We have designed a Queue Processor to do a large scale data migration from a CMIS IBM Filenet server to AWS S3. Although the process is working just fine, we have a performance issue as we need to move around 8 TB of data in Production. We have a staging environment which has close to 2 TB data, and the end to end process is taking over 20 hours, this won't be acceptable for Production. We looked at the various performance enhancement suggestions on Queue Processor like here : https://community.pega.com/knowledgebase/articles/system-administration/queue-processor-faq and https://community.pega.com/knowledgebase/articles/decision-management-overview/advanced-configurations-stream-service but the information seems to be conflicting each other and confusing, so here are our major questions:
1. Can we scale out to n no. of nodes to improve performance? right now we have 3 nodes where we are running the QP from, with 5 threads in each node. It seems the maximum partition size each QP can support is 20. If that's case, if i add 2 more nodes, then can i achieve ( 5 * 5) = 25 threads parallel performance or would it still do a max of 20 threads?
2. What is the difference between partition size and thread count? at one place there are used interchangeably in the articles above. Where at another place, it mentions partition size = no. of nodes * no. of thread per QP.
3. Can i increase the partition count beyond the default size of 20? So if i add more nodes should i have to keep increasing the partition size every time?
***Edited by Moderator Marissa to update Support Case Details***
We have a call scheduled with Pega to talk about the concerns of scaling and load balancing for Queue Processors on 09/23. Once this discussion has happened and we have received satisfactory explanations from Pega on this topic, i will close out this question.
Posted: 1 month ago
Posted: 11 May 2021 12:29 EDT
Ryan Taylor (rwtaylor)
BPM-Pega Solution Architect
I would suggest design change as well apart from optimizing infrastructure by adding dedicated kafka stream nodes , memory ,thread configuration
design change # try to optimize the design using dedicated Queues by using Queue-for-processing method instead of standard which will default msg entries in kafadata file system where you dont have dedicated partitions
After making this change your Queue Process no need to scan entire KAFKA-DATA in file system to identify the msg which need to queue; so that it will improve the performance
recently we had similar requirement. Default is 20 and you are planning to increase partition then it will apply to all. you surely don't want do partition more than 20 to Pega ootb processer.

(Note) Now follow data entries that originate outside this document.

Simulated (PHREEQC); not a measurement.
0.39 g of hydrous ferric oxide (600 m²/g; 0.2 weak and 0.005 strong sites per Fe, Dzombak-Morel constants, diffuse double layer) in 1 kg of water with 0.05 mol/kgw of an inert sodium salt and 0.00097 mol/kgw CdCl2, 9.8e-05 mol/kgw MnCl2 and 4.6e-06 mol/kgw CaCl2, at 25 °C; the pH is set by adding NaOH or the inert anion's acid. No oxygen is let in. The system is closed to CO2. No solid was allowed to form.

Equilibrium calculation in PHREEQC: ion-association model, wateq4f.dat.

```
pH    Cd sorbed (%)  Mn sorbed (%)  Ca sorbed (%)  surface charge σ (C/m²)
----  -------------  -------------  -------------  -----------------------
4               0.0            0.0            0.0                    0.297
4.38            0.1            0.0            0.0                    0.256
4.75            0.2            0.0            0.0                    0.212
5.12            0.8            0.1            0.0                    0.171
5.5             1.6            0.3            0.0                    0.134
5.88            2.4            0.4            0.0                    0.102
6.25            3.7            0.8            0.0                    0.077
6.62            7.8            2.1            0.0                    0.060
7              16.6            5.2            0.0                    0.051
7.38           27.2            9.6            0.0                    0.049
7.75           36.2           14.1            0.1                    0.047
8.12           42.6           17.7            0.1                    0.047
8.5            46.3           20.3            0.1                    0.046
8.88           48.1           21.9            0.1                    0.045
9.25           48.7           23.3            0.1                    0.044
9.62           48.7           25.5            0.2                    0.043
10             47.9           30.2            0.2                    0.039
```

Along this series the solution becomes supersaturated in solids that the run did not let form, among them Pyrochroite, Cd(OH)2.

I would prefer to follow pega support instruction on extend partition to your specific queue only and increase number of thread. Also check if commit can be done in group of 10-20. this is improve performance better.
I think the max number of concurrent thread is 20 throughout the cluster, so adding node might not be helpful. You can think of duplicating the queue processor. So, you can have 20 thread per queue processor.